The court considered this testimony and ordered Francis Linley to pay Medcalfe twenty pounds in damages.2 It based the size of this award on the loss of Medcalfe’s eye, the loss of his time, and “the great charge of the cure.”
While the Case of the Piglet’s Paternity shows the New Haven court at its medieval worst, the Case of the Exploding Gun shows the court as, at least in some ways, a surprisingly modern institution. It is true that neither jurors or attorneys are anywhere to be seen. But the court went to great pains to hear both the parties and all the relevant witnesses and delivered a judgment that seems reasonable and compassionate, given the limited information we have about the extent of Medcalfe’s injuries.
The procedure used by the parties in this case was miles away from the centuries-old system of common-law pleading used in English (and most American) courts until well into the nineteenth century. Had Medcalfe brought his case in England, he would have had to employ an attorney to draft an exceptionally complicated written pleading setting forth all of the facts legally relevant to his cause of action. A failure to do this correctly would be fatal to his cause. Similarly, his opponent would have had to hire an attorney to attempt to find fault with the first pleading and to draft a responsive pleading of his own. (As we’ll see in a moment, under contemporary English law, any action brought by Medcalfe would have had plenty of legal faults to find.) In some cases, the parties could keep trading replies and surreplies for quite some time, all the while arguing the technical defects of their opponents’ legal handiwork. In Medcalfe v. Linley, however, this complicated pleading process was simply skipped over. It looks as if there was some rudimentary form of pretrial discovery, since Magistrate Gregson had examined Francis Linley prior to the trial. But the parties were not judged on their pleadings. They could simply appear before the court and tell their sides of the story.
The trial was also surprisingly modern in terms of substantive law. Perhaps because this was a civil case, there was no citation to the Old Testament. The court may have attempted to act in a Solomonic way, but its judgment was not burdened with either biblical or contemporaneous legal precedent.

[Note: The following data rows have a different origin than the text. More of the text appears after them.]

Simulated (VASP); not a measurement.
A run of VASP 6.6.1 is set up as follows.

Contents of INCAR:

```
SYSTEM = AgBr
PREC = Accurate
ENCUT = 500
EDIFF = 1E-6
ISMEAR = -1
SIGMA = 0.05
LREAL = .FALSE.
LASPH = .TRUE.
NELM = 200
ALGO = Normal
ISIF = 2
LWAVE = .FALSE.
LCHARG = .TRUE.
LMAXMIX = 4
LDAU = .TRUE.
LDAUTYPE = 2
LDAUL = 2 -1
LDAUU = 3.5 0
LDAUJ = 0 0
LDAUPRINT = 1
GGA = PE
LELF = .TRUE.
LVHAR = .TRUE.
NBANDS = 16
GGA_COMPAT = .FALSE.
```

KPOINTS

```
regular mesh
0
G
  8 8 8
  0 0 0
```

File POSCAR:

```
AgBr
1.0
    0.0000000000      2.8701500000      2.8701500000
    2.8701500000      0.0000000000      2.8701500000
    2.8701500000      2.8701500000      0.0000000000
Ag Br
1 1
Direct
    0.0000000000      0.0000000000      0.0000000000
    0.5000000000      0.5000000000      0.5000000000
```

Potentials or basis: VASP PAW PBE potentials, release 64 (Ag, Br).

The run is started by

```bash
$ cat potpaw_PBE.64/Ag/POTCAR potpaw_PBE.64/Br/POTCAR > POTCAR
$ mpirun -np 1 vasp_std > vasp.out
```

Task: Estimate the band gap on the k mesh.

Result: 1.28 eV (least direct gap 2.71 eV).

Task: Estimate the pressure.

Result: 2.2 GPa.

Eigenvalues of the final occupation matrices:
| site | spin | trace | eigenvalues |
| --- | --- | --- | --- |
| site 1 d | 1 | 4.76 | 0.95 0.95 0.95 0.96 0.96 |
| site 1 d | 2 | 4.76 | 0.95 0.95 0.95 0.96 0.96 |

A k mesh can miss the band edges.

It’s a good thing for Medcalfe that this was so. English law at the time was decisively caveat emptor (let the buyer beware). A famous English legal case at the time illustrates the point. In 1603, a man named Chandelor purchased what he thought was a precious stone from a London goldsmith. The goldsmith told Chandelor the stone was a “bezar-stone,”3 and Chandelor paid the enormous sum of one hundred pounds to buy it. In reality, the stone was a fake. Chandelor sued the goldsmith and won an award in an English trial court. The goldsmith took an appeal, however, and succeeded in overturning the verdict. The justices held that there could be no cause of action against the goldsmith for “the bare affirmation” that it was a bezar-stone. This was the case even if the goldsmith actually knew it wasn’t a bezar-stone all along. The court reasoned that “everyone in selling his wares will affirm that his wares are good, or the horse which he sells is sound.” A cause of action only exists if the seller “warrants” that the goods are what they purport to be.4
Francis Linley hadn’t “warranted” his gun to be safe. If Medcalfe had brought his case before an English court, with an attorney and the right to jury trial, he would have been out of luck. From a modern point of view, the Solomonic decision of the General Court was infinitely more fair.
4
THE “BILLINGSGATE SLUT”
On the same day (December 3, 1645) that the General Court heard the Case of the Exploding Gun, it heard an action of a different sort brought by Hannah Marsh.1 Marsh’s case was what we would now call a defamation case, although, unlike the modern lawsuit, it was not an action for damages. As we’ll see, the court addressed the matter with the outward procedure of a lawsuit but, true to the court’s religious character, ended up resolving the matter as an internal church affair.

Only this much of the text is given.